Times come along when we desperately need to chat to another human being about the big issues in life. It’s usually best to find someone with a limp who doesn’t dispatch ego wisdom from a great height. For, without mutual empathy and brokenness exchange we are only walking into a co-dependency trap.
Of course, we tend to only learn this lesson after many wrong turns on the search for ‘advice’. Nowhere is it on offer more than within the Christian or Self-Help subcultures. Most of the Christian counselling is free, though at a hidden cost, while the Self-Help brand is usually focused on big bucks and lots of them. Counselling has been reduced to a recruitment drive for religious devotees, or a product to be dispensed on the production of a credit card. What would Jesus say?????

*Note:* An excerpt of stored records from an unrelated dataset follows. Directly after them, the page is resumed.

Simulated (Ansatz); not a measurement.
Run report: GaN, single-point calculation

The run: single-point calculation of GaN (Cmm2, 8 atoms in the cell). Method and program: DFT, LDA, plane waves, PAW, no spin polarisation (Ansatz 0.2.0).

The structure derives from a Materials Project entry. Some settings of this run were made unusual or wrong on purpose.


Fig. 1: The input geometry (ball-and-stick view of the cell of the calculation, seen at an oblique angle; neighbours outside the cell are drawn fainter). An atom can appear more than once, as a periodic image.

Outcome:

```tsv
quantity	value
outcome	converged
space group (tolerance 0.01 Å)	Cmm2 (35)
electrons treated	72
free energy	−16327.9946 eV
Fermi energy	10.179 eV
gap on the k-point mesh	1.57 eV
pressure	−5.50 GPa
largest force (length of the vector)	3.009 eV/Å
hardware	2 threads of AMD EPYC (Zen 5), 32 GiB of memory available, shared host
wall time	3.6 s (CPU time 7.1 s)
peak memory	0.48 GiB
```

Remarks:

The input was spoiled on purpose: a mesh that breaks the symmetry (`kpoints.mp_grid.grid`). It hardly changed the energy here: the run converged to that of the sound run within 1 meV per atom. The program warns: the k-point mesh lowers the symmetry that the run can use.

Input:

My own formative life was filled with regular ‘pastoral’ chats or check ups when I was involved in a hierarchical Shepherding group back in the 70s and early 80s. Taking the late Mr Wesley’s accountability structures within early Methodism we turned it into our own Frankenstein version of pastoral care. Every few weeks or so I’d be piously summed for a wee chat, during which I’d spill my guts about all the issues that were at boiling point in my young psyche-soul. With a beatific smile and bedside manner, my chosen Shepherd would listen carefully before dispensing a few home truths to take with me to ponder over. In our hierarchical set-up, I’m embarrassed to admit that I too played the counselling game, calling up my own wee unfortunate sheep friends for a concerned chat. Now, it was usually over coffee and biscuits but nevertheless it was a co-dependency situation where we marched into others’ personal lives in the guise of a God-given guide.
Looking back I’m amazed at how much info I both passed on and received during my years within the dysfunctional group. It was only years later that I discovered that most other folk just faked it, wearing masks of conformity whilst keeping their maverick nature closely under wraps. Eventually of course the whole thing went belly up, but at the great cost of those involved. Counsellor pastors were eventually revealed to have more internal problems than the folk that they counselled. My own particular counsellor fell into a long adulterous affair long after I had jumped ship. And to think that he had dispensed marital counselling to me and many others during our Shepherding sojourn, as a Model of a good Christian husband.
What I’m really saying is that it is difficult to know what goes on in the deep inner realms of any counsellor. So what are we to do? Well, as initially stated, it’s best to find someone detached from your religious involvement to bounce things off. Sadly many pastors have a vested interest in our continual committment and involvement in their organisations. Of course not all pastoral professionals operate like this but is difficult for them not to project the man/woman of God expertise of their ecclesiastical position. The best counsellors are those who rarely see us and have no association with our particular faith group. At least that’s my take on it.
Though many of us dispense with the bathwater of religious involvement our hurting psyches still yearn for advice. We turn to the Self-Help guru who appears to have it all together with their spirituality-only version of the beatific smile. Successful living is the new product on offer to those of us only too aware of our human frailty. Advice here usually costs and costs big, the justification pedalled is that everyone has to eat. I can understand that angle coming from a fully qualified psychiatrist, but not, I’m afraid for the supposed enlighten of heart. When cash is involved a co-dependency can be developed well by the counselling sell by date. The longer the spiritual input, the bigger the cheque. Frankly I’m appalled at some of the rates that leading spiritual teachers charge their clients for special one-to-one Skype sessions. We can be very gullible while in pain, and open to the smooth seductions of the professional spiritual charlatan. Of course, free material is often available from such spiritual counsellors, though it usually ends abruptly with an appeal for funds. Wisdom is needed in such matters. Best not to believe that all that glitters is gold in the marketplace of spiritual entrepreneurs.
So what do we do? Well, I believe that Divine Love brings along the right people for us to meet at the right time. All the Wisdom that we require already dwells within us. We just need a little encouragement to fine tune our inner hearing and listen to its startling revelations and counsel. Those sent are usually broken or semi-broken folk like ourselves. Those who have managed to limp just a little further along the Path of Life. Usually their input is for free, a gift of Love of which they may not even be aware. The greatest contribution that they can towards our spiritual welfare is to authenticate our own Journey of Self. We usually know in any present situation what we have to do. We only lack courage and the ‘go for it’ reinforcement of our fellow travellers. Generally such relationships are short-lived and for a specific temporal purpose. Divine Love will move us both on before things can turn dysfunctional.
At the end of the day, we are left with a most wonderous Self within, the masterpiece of Source, the One who walks with us in reassuring Presence.